Introduction and Doubt and Descartes Flashcards
Introduction to Epistemology and Metaphysics (20 cards)
What are the two main areas of philosophy covered in this course?
Epistemology, which is the theory of knowledge, and metaphysics, which explores the basic structure or nature of reality.
What is the overarching question combining epistemology and metaphysics?
What can we know of what there is? This links our understanding of reality (metaphysics) with what we can claim to know about it (epistemology).
What kind of knowledge is emphasized in this course?
The course focuses on ‘knowing that’—propositional knowledge—rather than ‘knowing how’ or practical knowledge.
What are some examples of ‘knowing that’ discussed in Lecture 1?
Examples include knowing that the Earth is round, London is the capital of England, water is H₂O, and that 2+2=4.
What are the three conditions of knowledge in the classic JTB model?
Justified True Belief: you must believe something, it must be true, and you must have good justification or reasons for the belief.
Why isn’t JTB (Justified True Belief) always sufficient for knowledge?
Because of Gettier problems—cases where someone has a justified true belief, but their belief is true due to luck, not knowledge.
What sources of knowledge were mentioned in the first lecture?
Experience, observation, authority, reason, and necessity.
Why is the course narrowing its focus to perception?
To make things more manageable and to closely examine whether our senses are reliable sources of knowledge about the external world.
How does the course approach building knowledge?
It asks whether we build knowledge from the ground up, and what foundational beliefs or perceptions support our worldview.
What challenge does focusing on ‘knowing that’ raise?
It may lead us to overvalue truth as the primary goal of knowledge, neglecting other important aspects like practical understanding or knowing how.
What is Descartes’ goal in the First Meditation?
To demolish all of his previous beliefs and find a firm foundation for knowledge by doubting everything that can be doubted.
What is Descartes’ method for testing knowledge?
Methodological scepticism: systematically doubting all beliefs to determine which, if any, are absolutely certain.
Why does Descartes question the reliability of the senses?
Because they have deceived him in the past, and it is unwise to fully trust something that has been deceptive even once.
What is the dreaming argument in Descartes’ doubt?
It highlights that we often dream experiences that feel real, so we cannot be certain we are awake—casting doubt on all sensory experiences.
Why isn’t the dreaming argument sufficient for total doubt?
Because it still assumes there is something real being copied; it doesn’t make us doubt necessary truths like math.
What is the Evil Demon hypothesis?
Descartes imagines a powerful demon deceiving him about everything—including logic, math, and sensory experience—to push doubt to the extreme.
Why does Descartes introduce the Evil Demon?
To create a scenario where even the most basic beliefs, including mathematical truths, could be false, ensuring radical scepticism.

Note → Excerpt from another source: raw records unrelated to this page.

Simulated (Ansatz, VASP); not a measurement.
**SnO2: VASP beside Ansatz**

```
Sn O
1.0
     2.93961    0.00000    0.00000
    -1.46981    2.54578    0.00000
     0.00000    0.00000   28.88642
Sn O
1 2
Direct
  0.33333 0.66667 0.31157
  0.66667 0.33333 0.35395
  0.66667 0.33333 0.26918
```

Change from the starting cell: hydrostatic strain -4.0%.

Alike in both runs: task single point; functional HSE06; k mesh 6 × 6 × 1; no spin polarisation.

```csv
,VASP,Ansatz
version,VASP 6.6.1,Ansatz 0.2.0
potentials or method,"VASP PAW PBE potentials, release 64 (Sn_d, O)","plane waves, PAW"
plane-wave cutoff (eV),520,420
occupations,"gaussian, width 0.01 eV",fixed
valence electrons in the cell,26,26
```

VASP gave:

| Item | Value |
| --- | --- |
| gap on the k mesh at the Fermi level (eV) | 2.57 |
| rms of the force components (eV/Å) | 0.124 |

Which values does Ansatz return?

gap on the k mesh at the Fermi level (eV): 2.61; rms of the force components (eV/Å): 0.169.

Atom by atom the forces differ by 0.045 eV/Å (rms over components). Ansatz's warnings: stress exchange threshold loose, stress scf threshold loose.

What is the point of Descartes’ radical doubt?
It is not an end in itself, but a way to reach certainty by identifying beliefs that cannot be doubted.
What is left after Descartes completes his demolition of beliefs?
Radical doubt: he cannot trust any of his experiences or reasoning, leaving him with nothing certain—yet this sets the stage for rebuilding knowledge.
What does Descartes promise to do next?
To find something that even the Evil Demon could not deceive him about, starting the reconstruction of knowledge on a firm foundation.